Sweet success for Danish entrepreneur

Lise Madsen left her home in rural Denmark at the age of 16 to train as a pastry chef. Now the mother-of-two runs a London-based cakes company and has cut a deal with Waitrose that will double turnover.

“I’ve always loved baking,” says Madsen, who left school at 16 to train as a pastry chef at the famous Ecole Lenotre in Paris, before moving to London to work in food management.

“There were days when I would be slaving away until 11pm at night. I got to the point where I thought, ‘Why am I doing this when I could be working for myself?’”

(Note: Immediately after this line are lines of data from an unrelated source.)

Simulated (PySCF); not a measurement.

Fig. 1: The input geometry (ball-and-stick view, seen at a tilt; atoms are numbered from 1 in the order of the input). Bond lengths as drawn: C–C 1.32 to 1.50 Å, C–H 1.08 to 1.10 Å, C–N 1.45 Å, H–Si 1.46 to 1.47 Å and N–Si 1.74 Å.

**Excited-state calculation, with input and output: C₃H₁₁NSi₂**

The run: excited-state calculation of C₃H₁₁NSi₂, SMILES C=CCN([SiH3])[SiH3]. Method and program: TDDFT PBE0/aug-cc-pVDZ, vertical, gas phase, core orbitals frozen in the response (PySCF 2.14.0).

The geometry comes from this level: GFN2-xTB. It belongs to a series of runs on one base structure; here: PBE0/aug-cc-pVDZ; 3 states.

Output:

So she quit her job and moved to Buenos Aires for four months to study Spanish and “tango dance all night long”. When she returned to London in 2000, she was ready to take the entrepreneurial leap and set up Honeyrose Bakery, selling hand baked organic cakes, cookies and muffins to coffee chains, blue-chip companies and at events such as the Chelsea Flower Show.

A year later, she decided to send a sample of her chocolate fudge cake to a buyer at Waitrose. It was love at first taste.

She started supplying two local stores. She then completed a successful trial in four more central London branches and has just signed a deal to provide all 107 Waitrose stores across the country with her baked treats.

Not bad for a company that started out with one cake mixer and one oven.

Madsen expects the firm’s turnover of just under £2m to double over the next 18 months and has invested £600,000 in a freehold factory that will allow her to boost the number of employees from 35 to 150.

She’s also roped her husband in. He left his job at AOL to become Honeyrose Bakery’s marketing director.

“He’s pretty brave working for his wife,” she admits. “Sometimes I have to put my foot down and remind him exactly who’s boss!”